Perspectiva del mercado

Global equities finished down last week as a hotter-than-anticipated U.S. Consumer Price Index (CPI) reading dimmed hopes of multiple interest rate cuts from the Federal Reserve (Fed) this year. Both the “supercore” CPI (which excludes food, energy and housing) and the trimmed-mean CPI accelerated on a year-over-year basis, marking the first time the trimmed-mean CPI increased since 2022. Volatility resumed on Friday over concerns about a broader conflict in the Middle East. Consequently, in a flight to safety, the 10-year U.S. Treasury yield experienced its largest daily decrease since the end of January.

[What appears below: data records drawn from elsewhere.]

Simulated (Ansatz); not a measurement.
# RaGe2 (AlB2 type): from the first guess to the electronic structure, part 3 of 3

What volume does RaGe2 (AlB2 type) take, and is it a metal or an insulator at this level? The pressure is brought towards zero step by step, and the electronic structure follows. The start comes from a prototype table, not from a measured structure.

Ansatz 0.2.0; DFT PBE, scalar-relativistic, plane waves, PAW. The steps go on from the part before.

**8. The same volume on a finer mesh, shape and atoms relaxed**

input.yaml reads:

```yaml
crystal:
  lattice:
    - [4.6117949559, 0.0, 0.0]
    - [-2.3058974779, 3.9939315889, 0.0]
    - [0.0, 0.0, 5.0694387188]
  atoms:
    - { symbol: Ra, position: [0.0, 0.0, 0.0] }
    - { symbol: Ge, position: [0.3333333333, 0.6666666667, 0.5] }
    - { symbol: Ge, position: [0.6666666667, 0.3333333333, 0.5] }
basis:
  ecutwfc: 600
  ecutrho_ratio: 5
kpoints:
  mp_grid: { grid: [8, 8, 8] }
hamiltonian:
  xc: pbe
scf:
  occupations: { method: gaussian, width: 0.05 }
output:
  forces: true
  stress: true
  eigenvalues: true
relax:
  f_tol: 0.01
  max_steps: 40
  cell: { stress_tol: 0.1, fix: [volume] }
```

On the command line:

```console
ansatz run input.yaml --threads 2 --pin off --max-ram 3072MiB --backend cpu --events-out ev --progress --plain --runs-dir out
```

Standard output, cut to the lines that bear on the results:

The culmination of macro events led the U.S. dollar to the highest level since November, and the MSCI World ex USA Index fell below its 50-day moving average for the first time since November as well. Earnings season kicked off last week, led by several of the largest firms in the Financial sector. While results largely beat consensus expectations, guidance on metrics such as net interest income, disappointed investors.

Gráfico de la semana

After Wednesday’s CPI upside surprise, investor expectations for multiple rate cuts rapidly changed. Consensus now expects two cuts, versus three at the start of last week.

We maintain that the Fed will be challenged to bring inflation down to its 2% target as personal consumption remains robust.

As interest rates stay higher for longer, we continue to emphasize quality allocations in portfolios.